And speaking of Essun and Nassun, just because Hoa is the key character of The Stone Sky does not mean that they are, themselves, not developed. Essun grows in this novel, yes, but Nassun’s development is key here - as well as the most heartbreaking. The trajectory of Nassun’s character arc is incredibly tragic, more so when the reader remembers that she is only a child. But it is a good reminder to the reader that suffering is not reserved for adults, that children suffer all the time; some come out of it broken, but some come out of it stronger than ever. It has been clear since The Obelisk Gate that the breaking of Nassun would only make her stronger - but the question in The Stone Sky is how she will use that strength, now that she sees the world for what it is.

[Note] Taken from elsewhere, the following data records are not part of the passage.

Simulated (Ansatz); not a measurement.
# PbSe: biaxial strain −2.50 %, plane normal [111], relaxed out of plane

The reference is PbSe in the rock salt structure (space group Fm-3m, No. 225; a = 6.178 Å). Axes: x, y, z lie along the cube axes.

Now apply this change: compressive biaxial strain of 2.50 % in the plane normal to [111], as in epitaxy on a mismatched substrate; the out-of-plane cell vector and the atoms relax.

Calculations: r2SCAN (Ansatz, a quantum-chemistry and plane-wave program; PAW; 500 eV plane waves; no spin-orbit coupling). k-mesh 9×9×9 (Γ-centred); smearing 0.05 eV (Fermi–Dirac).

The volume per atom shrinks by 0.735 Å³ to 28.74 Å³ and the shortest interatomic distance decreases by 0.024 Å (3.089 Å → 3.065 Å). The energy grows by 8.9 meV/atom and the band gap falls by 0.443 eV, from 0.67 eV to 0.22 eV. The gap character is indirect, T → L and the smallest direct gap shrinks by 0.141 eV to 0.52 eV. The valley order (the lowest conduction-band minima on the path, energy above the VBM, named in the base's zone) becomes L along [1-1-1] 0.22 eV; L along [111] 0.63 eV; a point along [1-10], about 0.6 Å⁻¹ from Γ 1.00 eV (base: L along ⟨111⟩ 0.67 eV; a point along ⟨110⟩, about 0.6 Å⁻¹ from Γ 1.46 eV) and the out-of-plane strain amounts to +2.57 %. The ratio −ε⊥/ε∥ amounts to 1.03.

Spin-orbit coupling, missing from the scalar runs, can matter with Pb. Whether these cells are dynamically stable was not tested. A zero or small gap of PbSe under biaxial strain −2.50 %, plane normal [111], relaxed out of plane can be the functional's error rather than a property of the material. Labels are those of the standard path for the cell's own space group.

In terms of themes, The Stone Sky is about the oppression and enslavement of others, and how such ideas are insupportable because nothing that is built on them can stand for long - cannot be allowed to stand for long, not by any right-thinking person. This theme runs through the entire trilogy, but reaches its fullest expression in this novel. When Jemisin talks about slavery and oppression and greed, she does so with elegance, but with a powerful rage and hard-edged rawness that no reader can possibly miss. If he or she misses them, or sees them but does not think them relevant, then the reader has either been living under a rock all this time or is being willfully ignorant. It is practically impossible to miss Jemisin’s point when there are excerpts like the following scattered throughout the novel:
…we will understand that people cannot be possessions. And because we are both and this should not be, a new concept will take shape within us, though we have never heard the word for it… Revolution.

Or this:
“It isn’t right… It isn’t right that people want me to be bad or strange or evil, but they make me be bad…” … “I just want to be ordinary! But I’m not and - and everybody, a lot of people, all hate me because I’m not ordinary. You’re the only person who doesn’t hate me for…for being what I am. And that’s not right.”

“No, it isn’t…”

Or this:
But there are none so frightened, or so strange in their fear, as conquerers. They conjure phantoms endlessly, terrified that their victims will someday do back what was done to them - even if, in truth, their victims couldn’t care less about such pettiness and have moved on. Conquerors live in dread of the day when they are shown to be, not superior, but simply lucky.

These ideas are the reason why I am so in love with this series, and why I think everyone else should read it. Just because it is genre fiction does not mean it does not tackle the hard realities of our real, contemporary world - and just because it is genre fiction does not mean that it cannot offer a possible solution to the issue. Because that is what Jemisin does at the end of this novel, and of this series as a whole: an ending that makes this series even more powerful, and even more relevant, than ever.

Overall, The Stone Sky is a magnificent conclusion to the hard, harsh, and epic tale of the Broken Earth trilogy. I was not entirely sure how Jemisin would bring the trilogy to a close, but I am glad that it was done the way it was done in this novel: bittersweet, and oh, so powerful. I am willing to bet that this will net Jemisin her third Hugo Award in a row, as well as cement her reputation as one of the best SFF authors currently writing. I am very much looking forward to what she will write next.